Hello,
During my experiment with adding title and host to scoring I have changed nutch source to allow setting boost values for fields in nutch config file. I am attaching patch for latest SVN version.
I was testing many values of these properties for our site and finally we use: 2.0 for host, 1.0 for all others. It was helping a little when our index contained a lot of pages from spam sites. When we removed those bad pages - it really does not matter as much as I hoped. Anyway I am attaching a patch so anyone can play with it.
Regards
Piotr
Index: conf/nutch-default.xml
===================================================================
--- conf/nutch-default.xml (revision 161968)
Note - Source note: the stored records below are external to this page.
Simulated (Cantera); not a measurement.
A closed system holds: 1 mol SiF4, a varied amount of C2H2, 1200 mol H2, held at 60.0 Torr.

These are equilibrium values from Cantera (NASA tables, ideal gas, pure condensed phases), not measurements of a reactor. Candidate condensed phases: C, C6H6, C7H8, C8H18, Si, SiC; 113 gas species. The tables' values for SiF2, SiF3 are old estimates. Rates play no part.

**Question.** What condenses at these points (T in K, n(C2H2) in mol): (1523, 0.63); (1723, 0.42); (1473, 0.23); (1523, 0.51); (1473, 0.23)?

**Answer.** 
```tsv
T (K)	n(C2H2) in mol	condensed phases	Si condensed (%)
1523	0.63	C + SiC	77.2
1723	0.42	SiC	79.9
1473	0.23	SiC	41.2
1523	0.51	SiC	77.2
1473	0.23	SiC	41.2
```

+++ conf/nutch-default.xml (working copy)
@@ -669,4 +669,43 @@
</description>
</property>
+<!-- query-basic plugin properties -->
+
+ <property>
+ <name>query.url.boost</name>
+ <value>4.0</value>
+ <description> Used as a boost for url field in Lucene query.
+ </description>
+ </property>
+
+ <property>
+ <name>query.anchor.boost</name>
+ <value>2.0</value>
+ <description> Used as a boost for anchor field in Lucene query.
+ </description>
+ </property>
+
+
+ <property>
+ <name>query.title.boost</name>
+ <value>1.5</value>
+ <description> Used as a boost for title field in Lucene query.
+ </description>
+ </property>
+
+ <property>
+ <name>query.host.boost</name>
+ <value>2.0</value>
+ <description> Used as a boost for host field in Lucene query.
+ </description>
+ </property>
+
+ <property>
+ <name>query.phrase.boost</name>
+ <value>1.0</value>
+ <description> Used as a boost for phrase in Lucene query.
+ Multiplied by boost for field phrase is matched in.
+ </description>
+ </property>
+
</nutch-conf>
Index:
src/plugin/query-basic/src/java/org/apache/nutch/searcher/basic/BasicQueryFilter.java
===================================================================
---
src/plugin/query-basic/src/java/org/apache/nutch/searcher/basic/BasicQueryFilter.java
(revision 161968)
+++
src/plugin/query-basic/src/java/org/apache/nutch/searcher/basic/BasicQueryFilter.java
(working copy)
@@ -26,6 +26,7 @@
import org.apache.nutch.searcher.QueryFilter;
import org.apache.nutch.searcher.Query;
import org.apache.nutch.searcher.Query.*;
+import org.apache.nutch.util.NutchConf;
import java.io.IOException;
import java.util.HashSet;
@@ -33,15 +34,24 @@
/** The default query filter. Query terms in the default query field are
* expanded to search the url, anchor and content document fields.*/
public class BasicQueryFilter implements QueryFilter {
+
+ private static float URL_BOOST = NutchConf.get().getFloat(
+ "query.url.boost", 4.0f);
- private static float URL_BOOST = 4.0f;
- private static float ANCHOR_BOOST = 2.0f;
- private static float TITLE_BOOST = 1.5f;
- private static float HOST_BOOST = 2.0f;
+ private static float ANCHOR_BOOST = NutchConf.get().getFloat(
+ "query.anchor.boost", 2.0f);
- private static int SLOP = Integer.MAX_VALUE;
- private static float PHRASE_BOOST = 1.0f;
+ private static float TITLE_BOOST = NutchConf.get().getFloat(
+ "query.title.boost", 1.5f);
+ private static float HOST_BOOST = NutchConf.get().getFloat(
+ "query.host.boost", 2.0f);
+
+ private static int SLOP = Integer.MAX_VALUE;
+
+ private static float PHRASE_BOOST = NutchConf.get().getFloat(
+ "query.phrase.boost", 1.0f);
+
private static final String[] FIELDS =
{ "url", "anchor", "content", "title", "host" };